Step 4: Calculate Your Total Required Revenue. Add your salary, costs, and profit together. £60,000 (salary) + £25,000 (costs) + £15,000 (profit) = £100,000 required revenue.

Step 5: Estimate Your Annual Billable Hours. This is the most humbling step. You likely have 220 working days a year. Subtract holidays, sick days, and admin days. You might only be able to bill 4-5 hours of an 8-hour day on client work.

A realistic target for a solo owner is 1,000 to 1,200 billable hours per year. Let's use 1,100 hours.

Step 6: Apply the Hourly Rate Formula. Divide your total required revenue by your billable hours.

£100,000 / 1,100 hours = £90.91 per hour.

Your minimum agency owner billing rate is approximately £91 per hour. This is the number that makes your business work.

How should an agency owner use this calculator?

Use this agency hourly rate calculator as a reality check and a planning tool. It shows you the minimum you must charge to build a viable business. Your final rate may be higher based on your expertise and the value you deliver.

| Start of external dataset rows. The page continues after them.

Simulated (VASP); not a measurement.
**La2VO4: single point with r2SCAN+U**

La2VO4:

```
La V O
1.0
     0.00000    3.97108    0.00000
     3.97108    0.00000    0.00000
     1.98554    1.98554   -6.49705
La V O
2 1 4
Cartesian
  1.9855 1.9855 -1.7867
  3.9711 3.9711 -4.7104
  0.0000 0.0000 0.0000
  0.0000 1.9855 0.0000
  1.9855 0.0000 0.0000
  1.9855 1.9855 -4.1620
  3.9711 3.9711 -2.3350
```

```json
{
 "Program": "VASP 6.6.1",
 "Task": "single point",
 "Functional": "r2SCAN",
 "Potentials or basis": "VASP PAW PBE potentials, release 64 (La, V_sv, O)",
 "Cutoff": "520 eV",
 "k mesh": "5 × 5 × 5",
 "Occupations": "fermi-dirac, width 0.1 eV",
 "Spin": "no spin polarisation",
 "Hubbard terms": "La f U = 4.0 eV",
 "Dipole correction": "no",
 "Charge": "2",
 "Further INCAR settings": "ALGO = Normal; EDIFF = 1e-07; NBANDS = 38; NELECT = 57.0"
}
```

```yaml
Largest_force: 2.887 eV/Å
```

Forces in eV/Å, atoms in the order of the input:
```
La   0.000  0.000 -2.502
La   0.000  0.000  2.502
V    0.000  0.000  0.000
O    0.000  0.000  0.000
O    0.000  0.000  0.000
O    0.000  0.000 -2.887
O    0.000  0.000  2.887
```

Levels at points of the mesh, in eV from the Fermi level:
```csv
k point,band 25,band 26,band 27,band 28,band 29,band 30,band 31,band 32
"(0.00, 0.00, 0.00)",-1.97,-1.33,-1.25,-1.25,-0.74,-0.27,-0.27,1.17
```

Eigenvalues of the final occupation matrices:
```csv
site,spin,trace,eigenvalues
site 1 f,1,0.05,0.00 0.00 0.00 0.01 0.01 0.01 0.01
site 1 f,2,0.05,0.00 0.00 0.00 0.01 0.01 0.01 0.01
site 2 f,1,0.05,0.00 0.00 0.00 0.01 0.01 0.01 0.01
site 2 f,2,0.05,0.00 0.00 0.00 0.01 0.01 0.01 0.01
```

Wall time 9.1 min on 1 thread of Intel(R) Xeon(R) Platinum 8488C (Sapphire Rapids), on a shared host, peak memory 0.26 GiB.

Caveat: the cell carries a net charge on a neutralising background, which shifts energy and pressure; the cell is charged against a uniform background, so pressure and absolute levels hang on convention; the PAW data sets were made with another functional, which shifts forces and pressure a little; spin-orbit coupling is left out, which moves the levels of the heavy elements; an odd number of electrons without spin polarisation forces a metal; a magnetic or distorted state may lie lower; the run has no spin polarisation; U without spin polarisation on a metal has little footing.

First, run the numbers honestly. Use a spreadsheet to list every single business cost. Don't guess. Look at your bank statements from the last year. This gives you a true cost base.

Second, be brutally realistic about billable hours. Track your time for two weeks. See how many hours are actually spent on client work versus running the business. This data is gold for setting your rate.

Third, use the calculated rate to price projects and retainers. If a client project will take 50 hours, you now know it needs to be priced at a minimum of £4,550 (50 x £91). This stops you from underquoting.

Finally, revisit this calculation every six months. As your costs increase and your expertise grows, your rate should increase too. This is how you build a financially healthy agency.

What profit margin should agencies target?

Agencies should target a net profit margin of 10-20%. This is the money left after you pay yourself a salary and all business expenses. It's the fuel for growth, savings for tax bills, and investment in new tools or team members.

Your hourly rate is a key lever to hit this target. If your calculated rate only covers costs and a salary, your profit margin is zero. That's a risky position. You have no buffer for slow months or unexpected costs.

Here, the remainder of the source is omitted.